Do hamsters & mice know they aren't actually getting anywhere when they run in a wheel?

This has bothered me forever. Sometimes my when I try to grab my mice they jump in their wheel and run for their lives. So I wonder if, in general, when they run in it, do they think they are getting some where? Or do they realize it’s just for fun or helping to relieve their anxiety?

My guess: When threatened, instinct tells them to move their little legs as fast as possible. They probably aren’t linking the concepts that fast moving legs equates to distance traveled away from danger which results in safety. They’re just moving those damn little feet as fast as they can. Since they’ve grown accustomed to doing that on the wheel, they just automatically go there when the running instinct kicks in.

Greetings. This is my first acton in straightdope forums as I just registered tonight. This one seemed safe enough to get my toes wet.
As a kid, I raised rats & mice to sell back to pet stores; also had every other critter possible at one point or other. I’m going to make a quick guess here that aside from that wheel there is probably a water bottle and a simple shelter (paper towel roll, cardboard box, etc…) and maybe a food bowl, if you bother with one, in the cage or screened aquarium the rodent resides in. You may have noticed as I did that catching that little sucker in the wheel is harder than grasping it in a corner or in its box. So did it. Also, even when cornered and your hand is closing as you catch it in a corner, its legs keep moving while they can; even if you lift it by the tail. The wheel is as good an option of somewhere to run as it has. Wherever it runs, it will keep running if it can. To answer your question straightly IMO: they ain’t that stupid; they just can’t do much else.
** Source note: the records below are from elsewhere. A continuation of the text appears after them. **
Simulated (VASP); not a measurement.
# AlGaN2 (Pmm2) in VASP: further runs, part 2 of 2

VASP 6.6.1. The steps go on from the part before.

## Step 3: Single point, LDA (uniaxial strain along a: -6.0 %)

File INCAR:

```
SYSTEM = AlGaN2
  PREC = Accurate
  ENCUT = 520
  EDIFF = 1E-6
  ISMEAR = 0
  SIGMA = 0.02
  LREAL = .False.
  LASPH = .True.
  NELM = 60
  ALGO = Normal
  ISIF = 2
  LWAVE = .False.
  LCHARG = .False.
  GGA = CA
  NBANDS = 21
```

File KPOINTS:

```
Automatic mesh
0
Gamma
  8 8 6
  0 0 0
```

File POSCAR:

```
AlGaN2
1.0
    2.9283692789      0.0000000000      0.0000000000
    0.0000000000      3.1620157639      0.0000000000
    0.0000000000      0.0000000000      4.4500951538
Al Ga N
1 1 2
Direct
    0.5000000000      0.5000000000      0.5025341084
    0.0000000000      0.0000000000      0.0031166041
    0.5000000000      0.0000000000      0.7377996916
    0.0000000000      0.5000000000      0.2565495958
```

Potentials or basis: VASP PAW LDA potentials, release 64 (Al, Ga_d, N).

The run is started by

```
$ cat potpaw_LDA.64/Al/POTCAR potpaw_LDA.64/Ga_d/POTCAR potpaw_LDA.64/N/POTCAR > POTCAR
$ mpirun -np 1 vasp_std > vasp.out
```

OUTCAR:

Well, we humans keep putting on the monkey suit every day, and driving for an hour to sit in a cubicle and talk to a computer, and do it over and over even though we’re not getting anywhere, and we’re supposedly much smarter than mice, so my guess would be…no.

if people use treadmills for exercise then why can’t they.

So you’re saying hamsters only do it to keep weight off?

Why do you think we call it the Rat Race?

The problem with the rat race is: even if you win, you’re still a rat. :slight_smile:

[Bolding Mine]

You need to talk to the people who told you to sit in the cubicle. They are supposed to give you a paycheck (reward) for your effort.

And at the very least hide your red stapler.


When I had hamsters as a kid, I studied them as they ran in their wheel. I noticed that the dumb ones would just run for a period of time, then get out. The smarter male hamsters would stop, check their map, then continue. The smarter female hamsters would stop and ask directions.

Welcome! :smiley:

I see a business opportunity here, GPS for hamsters.

I’d say they just enjoy it. Dogs enjoy running in a wheel, why not hamsters?

I’m wondering just how anyone could ascertain that a hamster or a mouse knows something like that. Consequently, I’m wondering how someone here could answer that question.

Ah, but the “reward” is like the pellets you give a hamster: it’s juuuuuuust enough to keep you alive and functional, and to pay for the maintenance of the monkey suit and the transportation to get you from your burrow to your cage and back each day.

So you never get anywhere, in the sense that you never can save anything and each day, you wind up in the same cubicle, running on the same wheel.

Yes, I’m heinously mixing the two metaphors.

I suspect the rat, though, runs out of boredom more than anything else. This could be empirically tested by giving rats tiny little remotes and 120 channels of cable TV (with premium channels, of course). NOW let’s see how long they run on that frickin’ wheel.

They’re pretending to fly.

By testing response under different conditions. If a rodent runs on the wheel in response to a threat of predation, it’s pretty evident that it thinks it’s getting somewhere, because otherwise the response makes no sense. So the OP may have answered his/her own question.

That would only illustrate running as a fear response, wouldn’t it? It doesn’t answer the question of whether the hamster knows it’s not getting anywhere in the absence of a threat.

I could imagine more tests. For example, if rodents run more when their cage is empty of food, then they (probably) think they’re moving somewhere to where they might find food. Conversely, if they slacken running after long periods of time with the same cage/wheel, that might indicate that they have figured out they aren’t getting anywhere.

Mind you, I have no idea whether anyone has run any of these tests. But I do think there are ways to get inside the rodent mind.

I think that in the OP scenario, the question does refer to a fear response. The approaching hand is a threat. Ya?